Commercially, the city of Smyrna was most famous for one product: Myrrh. Indeed so synonymous was the city with myrrh that it drew its name from the product Smyrna meaning bitter. Myrrh is a resin which is harvested from a shrubby tree and had a bitter taste. It is invariably associated with suffering and sorrow, and that is fitting for the church at Smyrna was a suffering church.

Every Christmas and we are reminded of the gifts given to the Christ child. Gold, frankincense and myrrh. Myrrh was emblematic of the suffering of the Saviour it pictured Him as the man of sorrows. On the cross Christ was offered to drink “wine mingled with myrrh” (Mark 15:23). After His death He was embalmed with “a mixture of myrrh and aloes” (John 19:39). At his birth, death and burial myrrh features, but not at His coming again for Isaiah tells us that when the Lord returns in glory he will be presented with gold and frankincense but no myrrh “They shall bring gold and incense; and they shall shew forth the praises of the LORD.” (Isaiah 60:6). When He comes again the Lord Jesus comes as Sovereign and not as Sufferer therefore there is no mention of Myrrh.

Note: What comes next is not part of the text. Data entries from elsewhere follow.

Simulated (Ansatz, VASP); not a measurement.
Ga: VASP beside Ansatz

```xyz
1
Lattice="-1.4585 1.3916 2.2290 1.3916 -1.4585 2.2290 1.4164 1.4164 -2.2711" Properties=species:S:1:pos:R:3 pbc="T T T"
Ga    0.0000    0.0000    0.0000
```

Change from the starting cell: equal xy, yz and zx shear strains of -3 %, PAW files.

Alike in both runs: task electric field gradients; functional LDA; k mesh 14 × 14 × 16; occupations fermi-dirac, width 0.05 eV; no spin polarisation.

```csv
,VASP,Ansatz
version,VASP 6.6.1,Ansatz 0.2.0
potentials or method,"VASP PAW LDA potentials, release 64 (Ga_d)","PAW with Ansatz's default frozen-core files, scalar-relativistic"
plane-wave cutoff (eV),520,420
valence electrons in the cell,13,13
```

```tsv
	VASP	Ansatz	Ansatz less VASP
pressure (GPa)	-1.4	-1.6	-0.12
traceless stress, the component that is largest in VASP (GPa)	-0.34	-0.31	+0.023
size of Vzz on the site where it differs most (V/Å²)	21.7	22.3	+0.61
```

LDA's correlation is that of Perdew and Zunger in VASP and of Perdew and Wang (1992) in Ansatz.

Now, let’s talk about this church at Smyrna. Who started it no one knows, but we do know from church history that its Pastor at the time of this letter was Polycarp. He was the angel of the church. It was a suffering church, constantly subjected to persecution by the pagan people because of their resistance to idols, by the Romans because they refused to acknowledge the Emperor as a god, and by the Jews who were constantly stirring trouble for the Christians there. There are great lessons for our church in this passage concerning tribulation and trial, and there is much we can gain from it.

I. Address To The Saints (Verse 8)

A. The Lord presents Himself as “the first and the last, which was dead, and is alive.” (Revelation 2:8).

1. It is not without reason that the Lord addresses them in this way.

B. All ready mentioned the fact that the Smyrnian citizens worshipped many gods, but there was one goddess which they particularly honoured.

1. Her name was Cybele and she was the goddess of nature and fertility and was worshipped in Rome as the Great Mother of the Gods.

2. She was deemed to have presided over mountains and fortresses, and on her head she wore a crown in the form of a city wall.